Analytic Function

Types Of Analytic Functions

Analytic functions are of two types:

1. Real analytic function

2. Complex analytic function

Each type of these functions is infinitely differentiable and possesses different properties.

Real Analytic Function

A real analytic function is an infinitely differentiable function whose Taylor series converges to f(x) pointwise for any x in the neighborhood of any point x_0 in its domain.

T(x)=\sum_{n=0}^{\infty}\frac{f^{n}(x_0)}{n!}(x-x_0)^n

A function f(x) is a real analytic function on an open set D in the real number line if for any x0 ϵ D,

f(x)=\sum_{n=0}^{\infty}a_n(x-x_0)^n=a_0+a_1(x-x_0)+a_2(x-x_0)^2+...

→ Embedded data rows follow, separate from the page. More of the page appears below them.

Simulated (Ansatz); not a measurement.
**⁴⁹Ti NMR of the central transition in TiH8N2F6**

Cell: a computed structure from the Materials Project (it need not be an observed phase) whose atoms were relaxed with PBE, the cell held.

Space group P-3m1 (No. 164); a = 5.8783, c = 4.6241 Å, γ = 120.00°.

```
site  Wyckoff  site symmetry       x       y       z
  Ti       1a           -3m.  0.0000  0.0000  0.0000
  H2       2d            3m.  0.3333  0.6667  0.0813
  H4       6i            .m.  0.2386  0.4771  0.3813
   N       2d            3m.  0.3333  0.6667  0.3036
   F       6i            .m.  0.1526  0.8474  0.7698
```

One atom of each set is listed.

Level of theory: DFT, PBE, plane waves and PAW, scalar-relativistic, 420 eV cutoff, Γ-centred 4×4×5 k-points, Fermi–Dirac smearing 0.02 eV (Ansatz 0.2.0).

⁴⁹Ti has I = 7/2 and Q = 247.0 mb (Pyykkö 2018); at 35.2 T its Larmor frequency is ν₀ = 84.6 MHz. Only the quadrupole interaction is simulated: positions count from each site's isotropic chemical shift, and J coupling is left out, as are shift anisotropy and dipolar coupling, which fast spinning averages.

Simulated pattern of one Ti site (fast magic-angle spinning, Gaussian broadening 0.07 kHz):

The series is convergent to f(x) for x in the neighborhood of x_0 .

The Collection of all real analytic functions on a set D is denoted by C^w(D) .

Complex Analytic Function

A function is complex analytic if and only if it is holomorphic which requires it to be complex and differentiable.

Let

f(x,y)=u(x,y)+iv(x,y)

be a complex function. Substituting x=(z+\bar z)/2 and y=(z-\bar z)/2i gives

f(z,\bar z)=u(x,y)+iv(x,y)

For f(z,\bar z) to be analytic, a necessary condition is that ∂f∂z=0.

To be analytic f=u+iv should only depend on z. Thus, real and imaginary parts u and v of f must satisfy:

\frac{\partial u}{\partial x}=\frac{\partial v}{\partial y}

\frac{\partial u}{\partial y}=-\frac{\partial v}{\partial x}

The above two equations are the Cauchy-Reimann equations.

For a function to be analytical, the necessary and sufficient conditions are that the partial derivatives of real and imaginary parts \frac{\partial u}{\partial x},\frac{\partial v}{\partial y},\frac{\partial u}{\partial y},\frac{\partial v}{\partial x} must satisfy the Cauchy-Reimann equations and must be continuous.

Properties Of Analytic Functions

• Functions formed by addition, multiplication, or composition of analytic functions are also analytical.

• The limit of uniformly convergent sequences of analytic functions is also an analytic function.

• Analytic functions are infinitely differentiable.

• The function f(z)=\frac{1}{z}, z\neq 0 is analytic.

• The modulus of the function |f(z)| cannot reach its maximum in U if f(z) is an analytic function defined on U.

• If f(z) is analytical and k is a point in its domain then the function \frac{f(z)-f(k)}{z-k} is also an analytic function.

• If f(z) is an analytic function on a disk D, then there is an analytic function F(z) on D such that F’(z) = f(z). F(z) is called the primitive of f(z).

• If f(z) is an analytic function on a disk D, k is a point in the interior of the disk and C is a closed curve that does not pass through k then

W(C,k)=f(k)=\frac{1}{2\pi i}\int C\frac{f(z)-f(k)}{z-k}dz

Where W(C,k) is the winding number of C around z.

• The zeroes of an analytic function are isolated points unless the function is identically zero.

• If C is a curve connecting two points z0 and z1 in the domain in the domain of an analytic function f(z) then,

\int_{c}f^{'}(z)=f(z_1)-f(z_0)

Applications Of Analytic Function

• In mathematical physics, analytic functions are crucial for solving two-dimensional problems.

• Analytic functions are used for fluid flow, electrostatic fields and heat flow problems.

Examples

Following functions are the examples of analytic functions:

• Exponential function

• Hypergeometric functions

• Trigonometric functions

• Bessel functions

• Gamma functions

• Logarithmic functions

• All polynomials